This is a fundamental misunderstanding of what these rankings are for. Let me illustrate:

Pre and early season rankings are inherently based in historical bias. Yes, it’s boring and predictable that the top five teams in the current polls were the top five teams from nationals this past year but sustained success is boring and predictable. If you’re asking for more diversity in rankings for the early season simply to have different teams in higher spots, then it fails to serve as an accurate snapshot of how good teams actually are here. Why do teams like Alabama and Ohio State in CFB and Duke in CBB always start highly ranked in their preseason polls? Because they have a history of sustained and continued excellence year after year. If you’ve noticed, Kenyon has been good forever and Emory, Denison, and Chicago have been good for a while at this point. They recruit well (yes, recruiting matters a lot in rankings, especially in a sport that is tied to a regulated clock for quality of athlete) and have good coaching with proper facilities. Do you want to know why Kenyon is ranked ahead of Denison? Because we are operating on the assumption that on an even field of suiting and training schedules, Kenyon will be better unless we are provided strong evidence otherwise (i.e. Kenyon performs badly in an important later season dual or midseason meet). If that’s an issue, then the entire pre and early season polling system is your issue.
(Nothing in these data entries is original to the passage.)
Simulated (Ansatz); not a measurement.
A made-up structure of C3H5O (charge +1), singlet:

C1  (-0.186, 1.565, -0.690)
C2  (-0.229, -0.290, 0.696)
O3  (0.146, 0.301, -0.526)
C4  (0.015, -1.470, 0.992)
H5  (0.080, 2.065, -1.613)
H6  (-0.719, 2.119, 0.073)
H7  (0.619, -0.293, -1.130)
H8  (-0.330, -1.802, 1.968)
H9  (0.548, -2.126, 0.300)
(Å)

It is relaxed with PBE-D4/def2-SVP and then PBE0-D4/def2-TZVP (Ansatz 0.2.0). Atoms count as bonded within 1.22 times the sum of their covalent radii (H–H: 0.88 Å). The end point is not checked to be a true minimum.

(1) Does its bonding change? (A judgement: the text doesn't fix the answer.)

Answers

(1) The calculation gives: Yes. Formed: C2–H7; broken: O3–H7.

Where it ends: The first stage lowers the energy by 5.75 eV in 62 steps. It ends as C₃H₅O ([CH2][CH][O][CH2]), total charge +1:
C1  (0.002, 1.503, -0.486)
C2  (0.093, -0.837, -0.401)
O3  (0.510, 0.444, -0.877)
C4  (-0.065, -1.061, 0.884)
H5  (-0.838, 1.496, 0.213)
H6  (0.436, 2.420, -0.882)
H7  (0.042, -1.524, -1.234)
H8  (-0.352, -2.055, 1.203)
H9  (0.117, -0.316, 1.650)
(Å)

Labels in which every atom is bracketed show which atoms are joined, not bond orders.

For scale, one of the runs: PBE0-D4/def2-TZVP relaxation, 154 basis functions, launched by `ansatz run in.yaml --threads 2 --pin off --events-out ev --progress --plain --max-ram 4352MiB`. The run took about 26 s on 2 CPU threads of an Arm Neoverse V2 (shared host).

This is not a complicated methodology like KenPom or FPI that regulates and informs CBB & CFB polls respectively where every aspect of data has a statistical rate that can sort teams in absence of direct competition in early and preseason polls. Swimming is an inherently objective thing to rank due to the nature of the sport. There is no three point variance or coaching decisions or schemes that can provide match up advantages and deliver early season wins over similar quality competition that can reasonably inflate poll positioning. The teams that swim faster and have swum faster are better. We have watches and clocks that inform us of how good at the sport someone is. The best teams are the teams who have their season best times be better than the swimmers of other teams. Those season/lifetime bests are what constitute the quality of a swim team. And for the purposes of pre and early season rankings, the most valuable thing we have for rankings is the previous PR’s and SR’s of the swimmers of the team.

Notably, this almost seems as a call for teams to utilize more early season speed and more suited dual meets in the early part of the season. To what end? What is stopping a marginal top 30 team from early suiting to boost their potential ranking only to see their end season SRS reflect the true quality of the team? We have to award a team with a high early season ranking due to a foolhardy training plan and then be surprised when their final ranking will fall off of a cliff due to other teams swimming better for the true suited meets? If that’s the case, then the ranking system loses all authority and meaning because now we’re basing overall team rankings as glorified team of the week awards. The authority of the polls is lessened if teams are jumping and falling dozens of spots on a monthly basis. Consistency is always key in any analysis, whether in intrinsic value or statistically based. Why would anyone pay attention to polls if this was the format? The only thing that this polling style would do is tell me how good this team is in October. Rankings are meant to be an all encompassing evaluation of a team that is based on one part history, one part current performance, and one part projection. Otherwise, we’re operating on a “prisoner of the moment” ranking system that fluctuates too wildly for anyone to give credence to it.